Why does everyone hate on treadmill runners? What’s a nice way to say that running at the gym is just as hard as running outside?
This question gets at something going on in the larger conversation about runners and running: why are we ever competitive about who is the more authentic runner? For example, I’d totally tell you that I’m a runner. I love to run. But over time, I decided I loved my runs best and was most motivated when I do intervals of running and walking. When I explain to people that I do run-walk intervals that aren’t designed for high-intensity training (I do a moderate 9-minute mile while I run and a medium walking pace during my walk intervals), I somehow feel like I have to justify it.

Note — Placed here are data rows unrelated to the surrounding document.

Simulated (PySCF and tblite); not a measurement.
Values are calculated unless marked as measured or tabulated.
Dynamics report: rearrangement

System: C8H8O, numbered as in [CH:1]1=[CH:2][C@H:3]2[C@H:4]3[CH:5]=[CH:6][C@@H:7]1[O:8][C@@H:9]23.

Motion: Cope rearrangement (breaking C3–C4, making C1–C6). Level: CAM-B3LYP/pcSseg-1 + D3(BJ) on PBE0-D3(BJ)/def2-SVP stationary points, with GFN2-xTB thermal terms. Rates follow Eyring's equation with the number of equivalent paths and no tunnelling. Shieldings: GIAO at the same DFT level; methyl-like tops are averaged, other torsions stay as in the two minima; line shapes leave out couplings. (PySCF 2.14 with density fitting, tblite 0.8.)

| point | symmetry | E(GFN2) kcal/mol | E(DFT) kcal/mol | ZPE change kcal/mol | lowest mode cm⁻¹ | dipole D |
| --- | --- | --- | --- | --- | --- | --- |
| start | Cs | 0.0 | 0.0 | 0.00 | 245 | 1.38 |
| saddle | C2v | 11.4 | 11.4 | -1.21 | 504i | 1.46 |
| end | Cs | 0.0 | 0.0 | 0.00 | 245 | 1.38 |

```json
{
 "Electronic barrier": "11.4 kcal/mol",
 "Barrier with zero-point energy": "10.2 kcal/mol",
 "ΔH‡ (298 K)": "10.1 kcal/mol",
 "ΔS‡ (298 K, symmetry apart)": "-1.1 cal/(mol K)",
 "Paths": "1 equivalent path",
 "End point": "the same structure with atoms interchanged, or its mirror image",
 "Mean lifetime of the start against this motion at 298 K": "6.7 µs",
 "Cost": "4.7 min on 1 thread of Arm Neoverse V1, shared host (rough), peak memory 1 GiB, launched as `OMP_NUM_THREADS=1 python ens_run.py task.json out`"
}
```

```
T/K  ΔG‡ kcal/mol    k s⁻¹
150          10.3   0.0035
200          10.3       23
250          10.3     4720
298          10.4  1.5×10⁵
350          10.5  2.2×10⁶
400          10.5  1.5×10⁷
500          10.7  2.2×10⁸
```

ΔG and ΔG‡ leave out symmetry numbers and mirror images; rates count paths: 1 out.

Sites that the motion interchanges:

If what motivates you is being able to control your pace and incline or watch a movie while you run…or if you like a temperature-controlled environment and don’t want to worry about cars and dogs…or if it’s because that cute guy or girl you’re dying to talk to runs on the treadmill next to you…the point is, it doesn’t matter! Your run doesn’t have to be through driving snow for you to be a runner. Proudly be a treadmill enthusiast!
If someone makes a disparaging comment after you’ve told them you run on a treadmill, you can always say something like, “Well, I love it. It works for me.” Or try: “I’m pretty happy with my workouts.” A good blank stare with a couple of blinks and then a change of subject can also do the trick. Blink. Blink. “So when’s your next race?” Remember: don’t let someone else’s ego get in your way.